Downgrading and fictitious marking refer to dishonest behaviors of reducing the specifications of a product without customer’s knowledge and labeling the product parameters according to the agreed specifications, in order to make a profit from the price difference. This is a typical trap in the solar street light market.

The components of downgrading and fictitious marking are usually parts whose specific parameters are not easily recognizable by customers on site, such as solar panels and batteries, whose actual parameters need to be tested with instruments. Many customers have experienced that the same parameters quoted by different merchants can vary greatly in price. Generally speaking, for the same product, the raw material cost is almost the same, and even if there are some price differences between different regions, labor costs and process matching may vary, and a 0.5% difference is normal. However, if the price is much lower than the market price, then it is very likely that you will receive downgraded and fictitiously marked goods. For example, if you request a 100W solar panel, the merchant will only price it based on 80W, but actually provide you with a power of only 70W, so he can make a profit of 10W from the price difference. The battery unit price is higher, and the return on fictitious marking is higher, making it a key area of fictitious marking.

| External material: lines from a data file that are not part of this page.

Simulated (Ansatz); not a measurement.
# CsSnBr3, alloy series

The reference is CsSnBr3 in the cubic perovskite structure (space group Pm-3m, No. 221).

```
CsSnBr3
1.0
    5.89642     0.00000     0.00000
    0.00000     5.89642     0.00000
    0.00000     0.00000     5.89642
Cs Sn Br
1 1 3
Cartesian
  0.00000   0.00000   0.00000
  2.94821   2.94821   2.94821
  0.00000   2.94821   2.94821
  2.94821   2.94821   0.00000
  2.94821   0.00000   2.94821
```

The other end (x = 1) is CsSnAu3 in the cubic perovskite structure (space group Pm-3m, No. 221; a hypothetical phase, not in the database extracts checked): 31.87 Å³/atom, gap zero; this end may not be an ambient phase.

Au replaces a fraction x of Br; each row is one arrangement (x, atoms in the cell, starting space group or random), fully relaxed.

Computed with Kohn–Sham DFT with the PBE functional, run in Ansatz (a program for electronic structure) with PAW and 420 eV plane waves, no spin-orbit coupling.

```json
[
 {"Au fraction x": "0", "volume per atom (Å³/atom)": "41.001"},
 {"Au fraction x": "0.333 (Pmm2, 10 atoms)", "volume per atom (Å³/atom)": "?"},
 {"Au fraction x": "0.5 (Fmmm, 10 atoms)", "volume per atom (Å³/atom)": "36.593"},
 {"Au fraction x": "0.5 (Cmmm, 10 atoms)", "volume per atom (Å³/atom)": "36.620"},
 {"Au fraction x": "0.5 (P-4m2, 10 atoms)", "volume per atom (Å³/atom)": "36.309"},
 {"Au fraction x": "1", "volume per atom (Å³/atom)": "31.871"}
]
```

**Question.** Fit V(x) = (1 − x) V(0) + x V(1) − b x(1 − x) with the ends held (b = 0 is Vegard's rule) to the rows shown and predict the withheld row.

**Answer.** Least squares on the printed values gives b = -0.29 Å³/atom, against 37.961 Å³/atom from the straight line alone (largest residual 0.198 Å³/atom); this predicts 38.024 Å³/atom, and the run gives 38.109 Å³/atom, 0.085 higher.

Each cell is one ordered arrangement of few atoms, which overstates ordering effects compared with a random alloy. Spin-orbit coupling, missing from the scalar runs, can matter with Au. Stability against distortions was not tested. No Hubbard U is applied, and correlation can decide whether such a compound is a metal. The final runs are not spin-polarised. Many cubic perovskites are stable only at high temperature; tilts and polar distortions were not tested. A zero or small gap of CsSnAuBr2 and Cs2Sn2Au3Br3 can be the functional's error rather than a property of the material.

Even if customers buy the same 6-meter 30W solar street lights, the results can be completely different. Merchants may claim that the light is 30W, and the number of lamp beads is also above 30W, but the actual luminous power is unknown. Customers can only see that the light does not perform like other 30W lights, and the working time and rainy days also vary. Even LED lights now have many dishonest merchants who falsely mark the rated power of the lamp bead with a small rated power bead pretending to be a high-power bead. Customers only know the number of lamp beads, but not the rated power of each lamp bead. For example, the small street lights or floodlights that are popular in Guangdong with dozens or hundreds of watts are actually made of 2835 or 5730 lamp beads with a rated power of only 0.1-0.5W per bead, and even if it is 100W, the actual rated power is only 10W.

2. Concept Switching

The most typical concept switch is with the battery. When purchasing batteries, what we ultimately want is the amount of energy that the battery can store, measured in watt-hours (WH), that is, the number of hours (H) that the battery can discharge using a certain power of light (W). However, customers often pay attention to the capacity of the battery in ampere-hours (Ah). Many dishonest merchants also guide customers to focus only on Ah and ignore the battery voltage.

Let’s look at the following relationship: power (W) = voltage (V) * current (A). Inserting this into the quantity of electricity (WH), we get: electricity (WH) = voltage (V) * current (A) * time (H), so electricity (WH) = voltage (V) * capacity (AH).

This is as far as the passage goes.